The next group of metrics I’ve seen used to great success are what I’ll call machine-sampled - these generally will come from your monitoring agent of choice and can include anything from memory usage, i/o operations, CPU utilization for your process, and so on. You might not initially think that these would ever be used as billable usage metrics, but there are cases where these make the most sense, such as when you’re more of an IaaS and you’re literally charging your customer for the total memory utilization of a set of carefully-controlled processes.

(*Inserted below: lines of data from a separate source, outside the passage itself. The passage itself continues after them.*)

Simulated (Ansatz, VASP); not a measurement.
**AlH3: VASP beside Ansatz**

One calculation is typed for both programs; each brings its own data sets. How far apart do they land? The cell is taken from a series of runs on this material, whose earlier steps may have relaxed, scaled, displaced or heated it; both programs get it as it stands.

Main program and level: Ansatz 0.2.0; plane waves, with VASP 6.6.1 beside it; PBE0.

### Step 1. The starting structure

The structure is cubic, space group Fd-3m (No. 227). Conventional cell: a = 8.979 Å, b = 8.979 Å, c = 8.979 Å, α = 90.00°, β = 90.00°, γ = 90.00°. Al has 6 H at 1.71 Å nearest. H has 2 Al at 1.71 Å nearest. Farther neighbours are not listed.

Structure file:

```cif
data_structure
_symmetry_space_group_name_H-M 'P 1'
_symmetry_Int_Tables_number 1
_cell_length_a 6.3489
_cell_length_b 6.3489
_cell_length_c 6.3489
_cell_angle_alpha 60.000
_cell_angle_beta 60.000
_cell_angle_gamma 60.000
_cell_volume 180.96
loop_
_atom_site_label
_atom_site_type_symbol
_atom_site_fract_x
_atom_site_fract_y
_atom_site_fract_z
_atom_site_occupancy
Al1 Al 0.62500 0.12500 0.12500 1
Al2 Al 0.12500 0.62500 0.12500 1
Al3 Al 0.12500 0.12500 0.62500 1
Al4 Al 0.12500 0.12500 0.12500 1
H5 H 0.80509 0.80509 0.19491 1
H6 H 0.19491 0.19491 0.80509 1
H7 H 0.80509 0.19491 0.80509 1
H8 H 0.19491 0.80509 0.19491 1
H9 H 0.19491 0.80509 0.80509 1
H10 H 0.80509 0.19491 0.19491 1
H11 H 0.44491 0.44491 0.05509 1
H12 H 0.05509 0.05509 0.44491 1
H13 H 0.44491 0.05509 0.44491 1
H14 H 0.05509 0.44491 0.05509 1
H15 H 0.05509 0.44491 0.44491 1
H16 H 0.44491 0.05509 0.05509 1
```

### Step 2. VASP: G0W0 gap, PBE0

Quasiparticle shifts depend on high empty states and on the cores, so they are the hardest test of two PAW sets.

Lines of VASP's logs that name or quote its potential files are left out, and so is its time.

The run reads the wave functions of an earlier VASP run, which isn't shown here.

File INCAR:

Infrastructure or Service Provider Captured

Finally, you could also rely on the underlying service provider for the metrics they generate regarding your usage of their platform for your own billable usage metrics if it makes sense. Some examples of these metrics would include cloudwatch metrics from EC2 and ELB, or the detailed billing report usage metrics you get from your cloud providers’ bills. There is a fairly hefty downside to using these though, and that’s they tend to be quite delayed, and in some cases, they can be very delayed (up to a day or several late).

Difference between operational metrics and usage metrics

Regardless of the source or type of the metric, we also need to take a moment to discuss the important relationship between metrics for operational use and metrics for billing usage. In many cases, and in fact all cases where I had a personal hand in working on these systems, SREs such as myself would often rely on the same usage metrics we used to bill our customers as useful information for debugging issues with our services and ascertaining the overall health of the platform. But the critical difference here is in how you handle these metrics - while it is generally OK for a few operational metrics to get lost here and there, it’s generally A Very Bad Thing® if you lose or corrupt any billable usage metrics.

As we explore the rest of the subsystems that power billing pipelines, this will become more evident, but even at the moment of data generation it’s extremely important to keep robustness top of mind. My favorite example of this is you’ll need to consider what happens to metrics currently being counted in memory when an application gets restarted or even killed unexpectedly. Were there important metrics that were lost? If so, what’s your tolerance for this? Could you have prevented it by having a controlled shutdown that waits until your currently-buffered metrics have been flushed to a metric collector?

Capturing Metrics

This hypothetical leads us nicely to our next phase, the capturing of metrics. If you’re familiar with prometheus then you’ll understand this as the contact point of the prometheus endpoint which exposes your metrics via http, and the prometheus scraper(s) which calls these endpoints regularly to harvest the metrics. Prometheus isn’t the only way to do this though; here are a few other methods which I’ve also used personally or read about:

  • Implementing a producer in your application to push metrics to a messaging service like Kafka
  • Putting a store-and-forward service like scribe between your application and a database or messaging service
  • Utilizing a metric collector like the datadog agent or similar open source collectors
  • Exposing your metrics via JMX and using a collector or metric agent to scrape this instead

Regardless which specific technology you select, you’ll either be pushing your metrics directly to another service or running a collector which scrapes an endpoint your application exposes. The main difference in these approaches is that it’s harder to guarantee every metric has been counted with a scrape-based approach vs. a push-based system. The trade-off here though is that a push-based system gives your application a hard dependency on the downstream service always being available, so you’ll want to make sure you consider this decision carefully.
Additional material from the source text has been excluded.